Sonic is a Go library for network and I/O programming that provides developers with a consistent asynchronous model, with a focus on achieving the lowest possible latency and jitter in Go.
MIT License
676
stars
16
forks
source link
Introduce a circular buffer that always returns continuous chunks #105
note: the same syscalls that make the mirrored buffer possible also make aeron possible. There's no other magic involved. Both aeron and sonic strive to use /dev/shm.
note: work in progress. I'm planning to testdrive this on edx in 1 weekish on a machine with plenty of RAM to spare
Why do we need this?
To avoid memory allocations and copies in tcp codecs, such as websocket, http or any other exchange specific protocol. What we mean by tcp codec is best understood through an example.
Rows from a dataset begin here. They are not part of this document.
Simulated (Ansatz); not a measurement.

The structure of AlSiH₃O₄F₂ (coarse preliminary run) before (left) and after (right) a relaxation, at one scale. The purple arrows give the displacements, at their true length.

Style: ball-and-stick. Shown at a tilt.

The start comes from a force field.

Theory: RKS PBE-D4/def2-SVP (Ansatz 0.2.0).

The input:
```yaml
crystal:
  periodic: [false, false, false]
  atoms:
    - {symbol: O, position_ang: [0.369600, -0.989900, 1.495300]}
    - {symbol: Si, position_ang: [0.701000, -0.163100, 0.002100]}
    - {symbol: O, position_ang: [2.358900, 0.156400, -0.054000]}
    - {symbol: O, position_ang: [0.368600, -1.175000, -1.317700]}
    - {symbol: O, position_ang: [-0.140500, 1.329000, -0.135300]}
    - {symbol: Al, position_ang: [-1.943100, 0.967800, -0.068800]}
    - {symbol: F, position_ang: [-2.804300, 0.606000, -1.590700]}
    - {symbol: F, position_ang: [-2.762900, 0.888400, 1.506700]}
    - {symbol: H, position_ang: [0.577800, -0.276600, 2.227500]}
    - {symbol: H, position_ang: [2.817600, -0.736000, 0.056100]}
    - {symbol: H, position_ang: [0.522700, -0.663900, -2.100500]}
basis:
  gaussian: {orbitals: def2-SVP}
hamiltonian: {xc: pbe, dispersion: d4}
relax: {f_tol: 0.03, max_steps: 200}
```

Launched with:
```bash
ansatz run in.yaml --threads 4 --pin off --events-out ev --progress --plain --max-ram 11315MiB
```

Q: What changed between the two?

Say a computer wants to communicate with us reliably. This computer sends us bytes through TCP. Now TCP only deals with reading/writing bytes, so we need to agree on a protocol with the computer to interpret those bytes. Moreover, TCP is a stream transport. A single tcp read might return 1 or 1000 bytes. We don't know ahead of time. This is in contrast with packet based transports such as UDP, where each network read will return us a single packet. A packet is at most 64KB, so we know ahead of time how much memory to allocate to accommodate any packet.
The TCP protocol is simple:
Each message has a variable length. It can be 1 byte or 1GB.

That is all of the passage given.